The Great Lakes have experienced a harsh winter. Michigan and the surrounding states have been plummeted with triple the amount of snow that occurs in a normal year. The areas have hit record-breaking lows, reaching well below zero. Pair that with extremely low wind chill levels, and it creates what is known as a polar vortex. There is a side benefit to the arctic air, though. Great Lakes water levels are expected to rise thanks to the frigid winter.
A report by Great Lakes Integrated Sciences and Assessments (GLISA) shows how the cold weather and excessive snow on the lakes determine the water level once it has melted. Along with the University of Michigan and Michigan State, GLISA discovered that the preceding season can help predict weather patterns and the expected water level.
The fall season actually shows how much ice is expected to build up over the Great Lakes based on the amount of evaporation that takes place. Researchers know this because the lakes lose heat from evaporation. Many factors are involved in the water level trends. El Niño is still thought to be responsible for today’s warmer lake temperatures, for example, even though it occurred in 1997.
The Great Lakes have experienced a few trends relating to the water levels over the past 50 years. Frigid winter temperatures may create an increase in 2014, but recent years have show an increase in ice coverage, a higher level of evaporation and growing temperatures in general.
These trends fluctuate as they continue in the same direction. Changes occur due to extreme weather conditions and record-breaking snowfall. The polar vortex that hit the Great Lakes region this month is an example of these fluctuations. The cold weather that blanketed the area is expected to create higher water levels this summer, however, which is good news for industries that depend on the Great Lakes. Once the weather breaks and the ice melts, the Great Lakes water levels are expected to rise. Thanks to the frigid winter, the area is expected to dodge a drought this year.
While these changes in water level do not make much of a difference to the average beach goer, they are significant in terms of agriculture and other industries that depend on using the waterways. The Great Lakes cover over 94,000 square miles and make up 90 percent of the freshwater in the United States, according to the Great Lakes Environmental Research Laboratory, as reported by the National Oceanic and Atmospheric Administration (NOAA.) When the water levels of the Great Lakes are down, it can create a host of problems.
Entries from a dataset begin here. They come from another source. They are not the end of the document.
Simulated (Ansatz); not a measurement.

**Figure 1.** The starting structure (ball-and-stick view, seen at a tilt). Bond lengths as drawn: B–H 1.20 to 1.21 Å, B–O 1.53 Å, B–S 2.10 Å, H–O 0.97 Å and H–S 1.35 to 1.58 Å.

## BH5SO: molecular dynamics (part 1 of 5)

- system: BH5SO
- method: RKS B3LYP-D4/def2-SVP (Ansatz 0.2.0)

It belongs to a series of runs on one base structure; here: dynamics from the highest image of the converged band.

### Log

In 2013, the Great Lakes experienced the lowest water levels on record since 1918. Such lows create a drought, which affects many areas. There is an economic impact associated with the declining water levels. It causes damage to fish and vegetation, puts a damper on tourism and reduces automotive production, as barges are required to lighten their load and carry fewer raw materials needed for producing new cars.
Despite having to tolerate the arctic temperatures and record high snowfall this winter, there is a side benefit. Once the snow and ice melt, the Great Lakes water levels are expected to rise thanks to the frigid temperatures.